I am creating this blog for some of the advanced SQL concepts which are generally not covered in normal blogs. So, if you are looking for some basic SQL tutorial, you can try other blogs like w3school and then come here for other concepts.
Windows Functions(aka Analytical SQL functions) –
A windows function runs a calculation on set of rows that are related to current row. A window can be defined using the over clause. The over clause can be used with –
- Partition By – Using this we can define the partition to form group of rows.
- Order By – Using this we can order the rows within a partition.
SELECT dept_name, emp_no, salary, avg(salary) OVER (PARTITION BY dept_name) FROM emp_salary;
–The above sql will calculate the average of salary by deptname. So, all rows with same deptname will have same avg salary.
The result will be similar to what you can expect from a group by clause with aggregate functions, but the major difference will be the number of rows. Group by will aggregate and reduce the number of rows, whereas the number of rows are not changed in the Partition by with Over clause.
The rows or range functions can also be used to determine the subset of rows within a partition. We need to specify the start and the end point with the rows and range functions.
-- specifies the entire result set from the partition
BETWEEN UNBOUNDED PRECEDING AND UNBOUNDED FOLLOWING
-- specifies 5 rows, starting 4 rows prior to the current row through the current row from the partition
BETWEEN 4 PRECEDING AND CURRENT ROW
-- specifies all of the rows from the current row to the end of the partition
BETWEEN CURRENT ROW AND UNBOUNDED FOLLOWING
-- specifies all of the rows from the start of the partition through the current row
UNBOUNDED PRECEDING
There may be use cases when you want to use data from preceding or following rows. In that case you can use LAG and LEAD. Just specify LAG(column_name, nth row)
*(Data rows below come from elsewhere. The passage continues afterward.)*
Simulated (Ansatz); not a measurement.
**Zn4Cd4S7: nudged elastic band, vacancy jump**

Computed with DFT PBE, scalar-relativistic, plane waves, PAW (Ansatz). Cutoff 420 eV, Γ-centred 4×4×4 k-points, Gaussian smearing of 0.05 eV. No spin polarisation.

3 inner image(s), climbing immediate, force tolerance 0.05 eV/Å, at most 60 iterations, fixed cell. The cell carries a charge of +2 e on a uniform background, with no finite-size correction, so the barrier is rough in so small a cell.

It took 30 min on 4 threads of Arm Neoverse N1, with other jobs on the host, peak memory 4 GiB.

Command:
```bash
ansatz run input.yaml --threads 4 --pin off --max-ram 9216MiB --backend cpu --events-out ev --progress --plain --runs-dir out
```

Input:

Select employee_id, department_id, salary, lead(salary, 1,0) over (partition by department_id order by salary nulls last) next_salary, lag(salary, 1,0) over (partition by department_id order by salary nulls last) previous_salary from employees order by department_id;
You can use other aggregates similar to average with the OVER clause.
SELECT Sales_Order_ID, Product_ID, Order_Qty
,SUM(Order_Qty) OVER(PARTITION BY Sales_Order_ID) AS Total
,AVG(Order_Qty) OVER(PARTITION BY Sales_Order_ID) AS “Avg”
,COUNT(Order_Qty) OVER(PARTITION BY Sales_Order_ID) AS “Count”
,MIN(Order_Qty) OVER(PARTITION BY Sales_Order_ID) AS “Min”
,MAX(Order_Qty) OVER(PARTITION BY Sales_Order_ID) AS “Max”
FROM Sales.Sales_Order;
Along with the aggregations, you can also use Row number, Rank and dense rank functions. ROW_NUMBER() shows the rows of each row starting from 1. If the partition by is used then the row number will start again from 1 in that specific window. Then we have RANK which gives a rank based of the variable used to order. If the value is same for two rows, then the RANK would be the same whereas the ROW_NUMBER would be different. And finally DENSE_RANK which is slightly different than the RANK such that when rank repeats, the next rows are still counted and then the next rank would be a non consecutive number(example – 1,1,3). Whereas the dense rank would be consecutive (example – 1,2,3).
Sequences –
A Sequence is a user defined object which automatically generates unique numbers. It is shareable among different users and is mostly used to create primary key value. We can use sequences anywhere to generate unique numbers. We can increase the efficiency of using the Sequence by caching them in memory.
CREATE SEQUENCE [schema.]sequence_name
[ AS datatype ]
[ START WITH value ]
[ INCREMENT BY value ]
[ MINVALUE value | NO MINVALUE ]
[ MAXVALUE value | NO MAXVALUE ]
[ CYCLE | NO CYCLE ]
[ CACHE value | NO CACHE ];
Once a sequence is created, you can use it to call the values using the currval and nextval. Whenever you call the currval, it will provide you the current value of that sequence. And once the nextval is called it will provide you the new value and the current value will again be set to that.
Indexes –
Indexes are schema objects for speeding the retrieval of rows by using pointers. So, this is used to improve the performance of the queries. Because indexes have pointers it directly points to a specific row and does not need to go through all the rows. Index is made on a table, so if a table is dropped, the index on that table is also dropped. Indexes are used when we refer to the indexed column in the where clause.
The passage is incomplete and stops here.